Group offers yeshiva learning with a Berkeley bent

Groups of two or three huddle over a talmudic text, trying to decipher its meaning and relevance.

The scene, a familiar one in traditional yeshivas, has found its way to Berkeley — albeit with a modern twist.

The East Bay Havruta Project, an informal study group, meets one Sunday evening every month.

"For me, this is the best way to study anything, especially Jewish text," co-founder Shachar Pinsker said. "There's a great harmony between the content and the method of learning it."

The Hebrew word havruta, alternatively spelled chevruta, comes from chaver, or friend.

The group was started last year by Pinsker, an Israeli and graduate student in Jewish studies at U.C. Berkeley, and Rachel Jacoby Rosenfield, then a U.C. Berkeley graduate student and now the Judaic studies coordinator at Marin's Brandeis Hillel School.

Both had experienced similar forms of study in Jerusalem and felt a void in the East Bay.

An average of 25 people routinely show up at Lehrhaus Judaica in Berkeley to discuss the havruta project's topic of the day, as presented by the group's leaders or members. The themes have included repentance, mourning, circumcision, sukkot and the significance of names.

After a brief introduction on the subject, the class members break into the small groups for a period of intense study and discussion.

The havruta project is trying to return to the days when the Talmud was taught as a series of ideas and concepts, not as rote law.

Yeshivas were the predominant learning institution of the day, and their method of study — focused interaction between small numbers of students, instead of one-way interaction between a teacher and a class — inspired dialogue and debate, conceptualization and communication.

Traditional yeshivas have largely fallen by the wayside in modern America, in favor of lecture-heavy Sunday school classes and theological graduate degree programs. As is the case with anything fashionable, however, a good idea will always come back into vogue.

There are certainly ideological differences between the havruta project and its traditional counterparts — mainly the presence of women and their role in the studies.

With a female founder and numerous female members, however, there is no mistaking the West Coast for the West Bank.

The only exclusion embraced here is that of the traditional teacher's role. Pinsker, Rosenfield or the occasional student's overviews are as close to lectures as it gets, with the real learning achieved during the small-group discussions.

"This is a community setting, where people of different levels and different backgrounds can come together and study," Rosenfield said.

"I was excited about having this kind of community in Berkeley, where you studied Torah for the sake of Torah, and did it in small groups so that you could really express your ideas and ask the questions you wanted to ask."

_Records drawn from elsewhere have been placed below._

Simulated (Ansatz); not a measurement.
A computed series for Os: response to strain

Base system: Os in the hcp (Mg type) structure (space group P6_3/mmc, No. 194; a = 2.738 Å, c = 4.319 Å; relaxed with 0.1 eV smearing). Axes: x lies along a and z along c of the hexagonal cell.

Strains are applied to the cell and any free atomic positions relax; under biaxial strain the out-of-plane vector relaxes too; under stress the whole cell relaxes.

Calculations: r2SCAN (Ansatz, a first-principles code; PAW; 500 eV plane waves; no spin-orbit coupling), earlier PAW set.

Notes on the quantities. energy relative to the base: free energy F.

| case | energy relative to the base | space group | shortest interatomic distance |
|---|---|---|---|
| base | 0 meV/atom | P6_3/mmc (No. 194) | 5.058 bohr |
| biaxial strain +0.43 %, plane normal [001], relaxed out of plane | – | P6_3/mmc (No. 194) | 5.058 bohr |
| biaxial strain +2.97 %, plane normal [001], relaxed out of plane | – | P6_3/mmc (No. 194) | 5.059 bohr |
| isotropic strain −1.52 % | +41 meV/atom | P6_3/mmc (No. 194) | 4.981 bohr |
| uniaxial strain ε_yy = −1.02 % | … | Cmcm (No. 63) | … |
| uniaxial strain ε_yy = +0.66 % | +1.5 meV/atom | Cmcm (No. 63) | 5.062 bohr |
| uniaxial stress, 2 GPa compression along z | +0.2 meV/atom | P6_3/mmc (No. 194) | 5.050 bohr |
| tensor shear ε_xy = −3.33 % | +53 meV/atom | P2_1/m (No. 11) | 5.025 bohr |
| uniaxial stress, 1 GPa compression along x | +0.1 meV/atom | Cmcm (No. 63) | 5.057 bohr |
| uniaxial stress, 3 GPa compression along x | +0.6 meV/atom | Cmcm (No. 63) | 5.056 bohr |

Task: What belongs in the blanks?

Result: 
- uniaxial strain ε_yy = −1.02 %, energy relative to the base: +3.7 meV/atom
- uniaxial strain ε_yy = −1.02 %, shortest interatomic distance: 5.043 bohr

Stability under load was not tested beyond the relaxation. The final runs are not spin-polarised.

Not only are people with limited backgrounds in Jewish study tolerated, they're encouraged to attend.

The groups are divided so that there is at least one Hebrew speaker in each, if at all possible, to give a first-hand translation of any Hebrew text that might be part of the presentation. Texts are also translated into English.

Those with extensive knowledge are partnered with those with a lesser degree of Jewish education.

"We have very intelligent people in the group who just don't happen to be Jewish scholars," Pinsker said. "They come with their own agendas and their own knowledge, and it just enriches the experience."

Pinsker added that he has found "a lot of spirituality in the Bay Area, but not a lot of Jewish studies." Thus, he encourages Jews to give his group a try.

"People are intimidated by this type of learning. They think they need to take `Introduction to Talmud' before they're ready to come here. But there's really nothing scary about it — they can jump right in and pick it up as they go. And what people get out of it is tremendous."